6.1. Model Validation Using Impedance Response
For the purpose of validating the model created of the motorette testbed, the impedance responses of the model and testbed were compared. The testbed impedance response was found by supplying the coil under test with a range of square wave impulses between 5 ms and 500 µs by changing the output frequency and duty cycle from the power module and is shown in Figure 16. Due to hardware limitations of the system level controller, pulses exceeding 5 ms and shorter than 500 µs were not tested. This process was conducted with pulse amplitudes of 480 V, 1 kV, and 4 kV, but no change was found in the impedance response. A handheld BK Precision 880 LCR meter was also used to measure the impedance at select frequencies.
As can be seen in Figure 16, there is close alignment between the impedance response of the model and the testbed results. The differences at lower frequencies are likely due to the upper limit on the pulse durations of 5 ms for the ETFE analysis as this limits the resolution of the lower frequency response data. Additionally, as the model only implements the 1 MHz mutual inductance and resistance it is expected that the model would have a more accurate representation at frequencies around 1 MHz. However, at frequencies above 5 MHz the model predictions become unstable due to simplifications in the modeling process, such as the simplification of skin effects and limits to the ladder circuit order. Additionally, for frequencies above 5 MHz, the noise level of the testbed produces distortion and uncertainty. Also of note is the diminished peak impedance of the testbed results of the XHV-9 in comparison to the XHV-6 and DEI results; this is due to the changes in the circuit topology discussed earlier that were done to increase stability of the power circuit.
After the general modeling process for a healthy coil was validated, the method for modeling the impact of air-filled voids and insulation delamination was validated using the milled coil discussed earlier. The changes to the impedance of the MCTL model with and without delamination are compared to the testbed results of the coil before and after the turn 1 insulation was milled down in Figure 17. As the XHV-9 testbed was used for testing, the peak impedance is diminished; thus, a direct comparison of the undamaged and 0.5 mm milled impedances cannot be made. Nonetheless it can still be observed that both the MCTL model and the testbed results experienced equivalent peak shifts with the resonant frequency changing from approximately 2.97 MHz to 3.06 MHz with a gain increase of about 0.6 dB. As can be understood from the analytical impedance model of a ladder circuit, both the MCTL model and the testbed experienced a reduction of the GW capacitance of the same amount; this is in line with expectations based on dielectric theory, thus validating the modeling approach for insulation abnormalities.

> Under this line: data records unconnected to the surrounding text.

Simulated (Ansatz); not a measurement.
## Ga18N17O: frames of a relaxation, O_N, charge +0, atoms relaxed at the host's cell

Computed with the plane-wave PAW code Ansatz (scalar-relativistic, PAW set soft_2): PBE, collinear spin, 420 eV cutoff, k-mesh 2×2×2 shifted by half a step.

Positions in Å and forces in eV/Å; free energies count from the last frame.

6.2. Simulation of the Overvoltage Phenominom and Voltage Distribution of the Coils
With the impedance response of the MCTL model validated through comparison to testbed results it is possible to use the proposed single coil model to simulate the response of a full phase of a stator winding. To do so, a simulation model was created that consists of eight coils placed in series. The coils are connected to a pulse generator with a 2 m lossy transmission line whose p.u. impedance was modeled to reflect the cable used on the testbed. Additionally, it is assumed that the neutral point of the machine is grounded, thus the output of the last coil model is also grounded. The impulse response of the simulation model when excited with a 100 kHz impulse with an amplitude of 2400 V and a rise time of 20 ns is shown in Figure 18. It can be clearly seen that the voltage of the first coil experiences the highest overshoot and a higher frequency oscillation than the other coils; this is expected for a setup with a grounded nutral point. Because this simulation is designed to reflect a more real world application instead of a worst case scenario (i.e., long cables with a high impedance mismatch), the voltage overshoot at coil 1 is only 22.88%. However, when the simulation was repeated with a 100 ns rise time to represent operation by a Si inverter, the overshoot was limited to 7.5%, meaning the SiC operation represented a three times increase in the percent overvoltage.
As discussed above, another key area of concern for modeling the electrical stress placed in stator insulation is the voltage difference between adjacent conductors. The voltage differences between turns 1 and 2, 3 and 4, and 5 and 6 for the first coil using the same simulation setup as described above are shown in Figure 19. Due to the fixed nature of the turn positions within a form wound coil, the potential issue of the first and last turns becoming adjacent is never an issue; nonetheless, the TT insulation can still experience high voltage potentials especially near the machine terminals. Figure 19 illustrates that for a brief period of every cycle, the TT insulation between turns 1 and 2 experiences the full electric potential of the DC bus voltage. To further investigate this, the proposed method of using the turn voltages from the MCTL model as an impetus for the FEM model can be employed as is discussed below.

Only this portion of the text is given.